Here is the funding page. Please consider supporting if the anthology appeals to you! Fablecroft is also running a blog tour, and this is the roundup page.

I’ve been invited to participate, and if it’s funded, I’ll be able to write about the Lioness of Brittany, Jeanne de Clisson.

A brief summary of her life: she was a French noblewoman born in 1300. At the age of 12 she was married to her first husband, a 19-year-old nobleman, and they had two kids but then he died. Her second husband was Olivier de Clisson III, and they loved each other dearly. They went on to have five children. According to BBC, “Olivier came under suspicion and criticism from Charles de Blois for failing to hold Vannes against the English forces, and so Clisson defected to the English side. In the summer, 1343, while he was attending a tourney in French territory, Olivier was arrested and taken to Paris for trial. Fifteen of his peers, including his friend Charles de Blois, found him guilty of treason and on the 2 August, 1343, he was executed by beheading at Les Halles, on the orders of King Philip VI. Olivier’s head was then sent to Nantes and displayed on a pole outside the castle of Bouffay.”

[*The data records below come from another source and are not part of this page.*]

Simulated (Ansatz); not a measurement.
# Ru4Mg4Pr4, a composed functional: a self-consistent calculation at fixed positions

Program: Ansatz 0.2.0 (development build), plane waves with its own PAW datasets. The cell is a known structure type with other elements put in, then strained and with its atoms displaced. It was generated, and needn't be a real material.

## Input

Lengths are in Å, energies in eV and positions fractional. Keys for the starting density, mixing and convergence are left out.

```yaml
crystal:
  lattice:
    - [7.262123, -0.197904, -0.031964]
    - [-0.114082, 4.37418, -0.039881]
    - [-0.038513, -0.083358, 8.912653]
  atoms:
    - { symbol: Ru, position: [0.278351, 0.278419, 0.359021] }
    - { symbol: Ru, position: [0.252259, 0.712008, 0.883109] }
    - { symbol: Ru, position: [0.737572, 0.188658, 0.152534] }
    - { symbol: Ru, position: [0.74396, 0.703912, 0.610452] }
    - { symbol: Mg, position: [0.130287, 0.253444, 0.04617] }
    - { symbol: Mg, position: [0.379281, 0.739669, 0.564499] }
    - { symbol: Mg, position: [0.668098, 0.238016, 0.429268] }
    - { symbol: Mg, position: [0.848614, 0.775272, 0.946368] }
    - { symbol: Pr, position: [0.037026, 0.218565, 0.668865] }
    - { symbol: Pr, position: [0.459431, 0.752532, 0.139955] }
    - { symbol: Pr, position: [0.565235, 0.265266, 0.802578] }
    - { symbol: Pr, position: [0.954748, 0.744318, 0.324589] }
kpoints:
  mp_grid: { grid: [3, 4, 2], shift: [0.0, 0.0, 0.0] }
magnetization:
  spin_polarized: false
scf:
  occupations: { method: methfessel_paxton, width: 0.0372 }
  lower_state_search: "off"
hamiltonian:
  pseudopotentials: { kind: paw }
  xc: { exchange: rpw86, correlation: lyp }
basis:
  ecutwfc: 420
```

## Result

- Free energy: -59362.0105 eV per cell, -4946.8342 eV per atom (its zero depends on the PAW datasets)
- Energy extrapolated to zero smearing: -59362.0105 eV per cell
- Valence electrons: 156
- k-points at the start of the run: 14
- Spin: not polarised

This broke Jeanne’s heart.

Then she was pissed.

She swore revenge against the King and his noblemen, especially Charles de Blois. She sold her lands, raised money, and some sources say she sold her body to raise more funds. Then she bought three ships, which she painted black and gave red sails.

And then she became a pirate. She attacked the King’s ships and killed almost everyone, but left one or two alive so that the stories of the Lioness of Brittany could spread. BCC also says, “Jeanne and her fleet also assisted in keeping the English Channel free of French warships, and it is very likely that as a privateer she had a hand in keeping supplies available to the English forces for the Battle of Crécy in 1346. When King Philip VI died in 1350, it was not the end to Jeanne’s revenge. She continued to wreak havoc among French shipping, and it was reported that she took particular joy in hunting down and capturing the ships of French noblemen, as long as they were aboard. She would then personally behead the aristocrats with an axe, tossing their lifeless bodies overboard.”

After 13 years, piracy began to get a little old, so she retired to England and married again, this time to Sir Walter Bentley. Eventually she returned to France, and after she died, her ghost has been said to have been seen haunting Clisson Castle.

Source: BBC, Jeanne de Clisson – the ‘Lioness of Brittany’

So I thought she definitely fit the billing of the prompt of the anthology, which was to pick women who bucked the trends of their time. I’ll be adding some fantasy elements, and hopefully it’ll have the sort of atmosphere of Jonathan Strange and Mr. Norrell or Naomi Novik’s work. I originally learned about the Lionness when I was researching badass lady pirates for this post I wrote last year.

I’m really looking forward to it and hope it funds!